Rex Tillerson has made 18 foreign trips since he was confirmed as secretary of state on February 1, 2017: Only one them, a two-day visit to Mexico City early in his tenure, was south of the U.S. border.
Tillerson was back in Mexico City on Friday, the first stop in his first multi-country tour of Latin America and the Caribbean. But while U.S. officials were planning his trip, Chinese Foreign Minister Wang Yi met late last month in Chile with 33 members of the Community of Latin American and Caribbean States and invited them to become part of China’s Belt and Road Initiative, a massive infrastructure plan that aims to connect China to its Asian neighbors and farther afield. Chinese investment in these countries has gone beyond raw-material extraction to car manufacturing, tech, and telecoms.
China’s trade with and investment in the region deepened at around the time of the great recession of 2008. Between 2015 and 2019, it plans to invest $250 billion in direct investment in the region and about $500 billion in trade. It’s well on its way: China is already the largest trading partner of Argentina, Brazil, Chile, and Peru.

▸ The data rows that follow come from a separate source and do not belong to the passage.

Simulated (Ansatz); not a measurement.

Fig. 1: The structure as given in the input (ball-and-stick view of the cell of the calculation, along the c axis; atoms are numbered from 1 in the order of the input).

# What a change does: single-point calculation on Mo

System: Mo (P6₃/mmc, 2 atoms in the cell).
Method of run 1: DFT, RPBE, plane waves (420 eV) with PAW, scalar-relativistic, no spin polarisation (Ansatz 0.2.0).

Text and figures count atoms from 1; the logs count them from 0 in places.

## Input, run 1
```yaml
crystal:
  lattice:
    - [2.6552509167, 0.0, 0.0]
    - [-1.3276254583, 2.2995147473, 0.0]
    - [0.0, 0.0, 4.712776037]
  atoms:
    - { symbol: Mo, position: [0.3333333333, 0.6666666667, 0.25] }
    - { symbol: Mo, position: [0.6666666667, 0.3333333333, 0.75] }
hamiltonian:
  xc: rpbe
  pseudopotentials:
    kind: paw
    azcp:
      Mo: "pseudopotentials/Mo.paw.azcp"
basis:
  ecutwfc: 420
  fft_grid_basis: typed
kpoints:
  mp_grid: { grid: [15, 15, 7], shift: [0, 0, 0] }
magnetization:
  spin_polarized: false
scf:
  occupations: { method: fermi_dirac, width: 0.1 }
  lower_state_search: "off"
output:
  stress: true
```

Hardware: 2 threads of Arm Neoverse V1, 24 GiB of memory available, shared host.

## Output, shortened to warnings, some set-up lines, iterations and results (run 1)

As I’ve previously written, countries in Africa, Asia, and Latin America have a hard time securing international financing because of poor governance, corruption, and their economic policies. But China goes to them, builds desperately needed roads, railways, and ports, and uses these new facilities to transport raw material to feed its growing economy and population. China is an attractive investor not only because it has a policy of non-interference in the domestic affairs of its partner countries but because its projects are completed at a speed that developing nations are unused to. More importantly, perhaps, it offers to finance these projects on easy terms. But there’s always a catch, Tillerson said Thursday at the University of Texas, his alma mater.